David Cesarani, ed. Port Jews: Jewish Communities in Cosmopolitan Maritime Trading Centres, 1550-1950. London and Portland: Frank Cass Publishers, 2002. vii + 208 pp. $55.95 (paper), ISBN 978-0-7146-8286-0; $180.00 (cloth), ISBN 978-0-7146-5349-5.
Reviewed by David Graizbord (Committee on Judaic Studies, University of Arizona)
Published on H-Atlantic (May, 2005)
Reframing Jewish History
Historians of modern Jews have devoted considerable attention to Jews' "modernization," often viewing that phenomenon through the lens of Jews' encounter with the European Enlightenment and with the prospects and subsequent dilemmas of political emancipation. Scholars have frequently presented two Ashkenazic figures or "types" from middle Europe as emblematic of the decline of Jewish tradition and as agents of cultural change that contributed to the collapse of the ghetto in modern times. The first figure is the cosmopolitan "court Jew"--in most cases, a financier. He is typically portrayed as a precursor of Jewish modernity for his integration with and participation in the (proto-)capitalist economy and court society of absolutist, central European states. The second type is the eloquent maskil, meaning a proponent of Haskalah, the native Jewish ideology of "enlightened" modernization. His pursuit of secular scholarship and his rationalistic critiques of rabbinic tradition, the story goes, provided key elements of the durable intellectual basis for the secularization of Jewish society and culture. The essays in this collection are largely devoted to examining a typological alternative to these overrated figures--the "port Jew." By extension, the volume participates in the long-term effort, begun in such works as Todd Endelman's The Jews of Georgian England (1979), to correct a tendency in the historiography to see Jewish history since the late-eighteenth century largely as the outcome of a process of self-conscious westernization as represented by the lives of highly atypical, Germanized Jewish intellectuals.
All but one of the essays in the volume are historical case studies. They primarily test, not cultural evolution in port cities--as suggested by the urban-geographic analysis of Brian Hoyle's opening essay--but the utility of the construct of the "port Jew." This designation identifies a social type first discussed in separate works by two of the contributors, Lois Dubin and David Sorkin.
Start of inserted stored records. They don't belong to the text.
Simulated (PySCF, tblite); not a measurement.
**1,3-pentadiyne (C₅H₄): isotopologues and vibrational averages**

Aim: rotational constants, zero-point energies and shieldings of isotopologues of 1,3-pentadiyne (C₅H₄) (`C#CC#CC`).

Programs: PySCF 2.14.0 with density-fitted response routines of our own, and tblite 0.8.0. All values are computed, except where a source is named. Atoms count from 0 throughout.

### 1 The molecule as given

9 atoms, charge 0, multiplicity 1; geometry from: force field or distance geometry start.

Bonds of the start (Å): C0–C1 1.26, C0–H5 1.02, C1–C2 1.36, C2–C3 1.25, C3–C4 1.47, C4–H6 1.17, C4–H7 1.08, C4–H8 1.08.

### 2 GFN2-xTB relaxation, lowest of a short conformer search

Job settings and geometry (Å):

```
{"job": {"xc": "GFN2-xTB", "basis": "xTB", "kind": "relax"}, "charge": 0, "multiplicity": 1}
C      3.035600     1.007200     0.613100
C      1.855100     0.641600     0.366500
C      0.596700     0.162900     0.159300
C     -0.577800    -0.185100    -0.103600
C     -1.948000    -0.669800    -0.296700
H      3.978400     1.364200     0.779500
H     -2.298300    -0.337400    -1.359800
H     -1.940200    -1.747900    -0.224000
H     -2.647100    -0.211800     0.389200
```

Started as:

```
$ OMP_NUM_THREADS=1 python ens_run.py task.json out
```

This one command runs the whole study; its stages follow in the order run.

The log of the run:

For Dubin, "port Jews" were (and are) not simply Jews who lived in port cities. Rather, they were Jewish merchants "valued for their engagement in the international maritime trade upon which such cities thrived" (p. 47), men whose path toward integration with their host societies was therefore unique. Here, Dubin reprises her thesis about modern Trieste that "the kind of interaction that occurs in the port ... leads to significant [Jewish] acculturation ... and contributes to a non-denominational morality shared by productive, useful merchants" (p. 51). Dubin further proposes that the "port Jew" be extended to describe "port Jewry"--a particular type of Jewish community existing at the historical nexus between maritime commerce, utility, and culture. Finally, she argues that the two concepts, "port Jew" and "port Jewry," may serve as useful tools in the comparative study of Jewish societies, individuals, and their surrounding non-Jewish societies across time and space. By contrast, Sorkin regards "port Jew" as a concept applicable only to a historically unique cohort of Sephardi and Italian-Jewish merchants who participated in the Mediterranean and transatlantic economy of the seventeenth and eighteenth centuries. The socio-cultural profile of these men, as Sorkin and others have contended, was marked by religious adaptability and a reluctant cosmopolitanism that was alien to both traditional and "enlightened" Jewish identities. Sorkin is especially wary of disassociating the concept of "port Jews" from the historical problems of modernization that he originally intended the concept to illuminate, including the distinctive process(es) of Jewish emancipation. His article for the collection is partly an attempt to refine an understanding of Jewish emancipation (as distinct from its historical consequences) by constructing a brief typology of the phenomenon. In so doing, Sorkin attempts to clarify what he sees as the historical place of "port Jews" in specific, local forms and instances of that phenomenon. Against Dubin's expansive view, he proposes that the distinction between Jews who live(d) in port cities and "port Jews," should be maintained. This, he contends, would prevent the dilution of the concept, "while identifying the phenomenon of Jews in port cities as a virtually unlimited subject with neither fixed geographical nor chronological boundaries" (p. 31).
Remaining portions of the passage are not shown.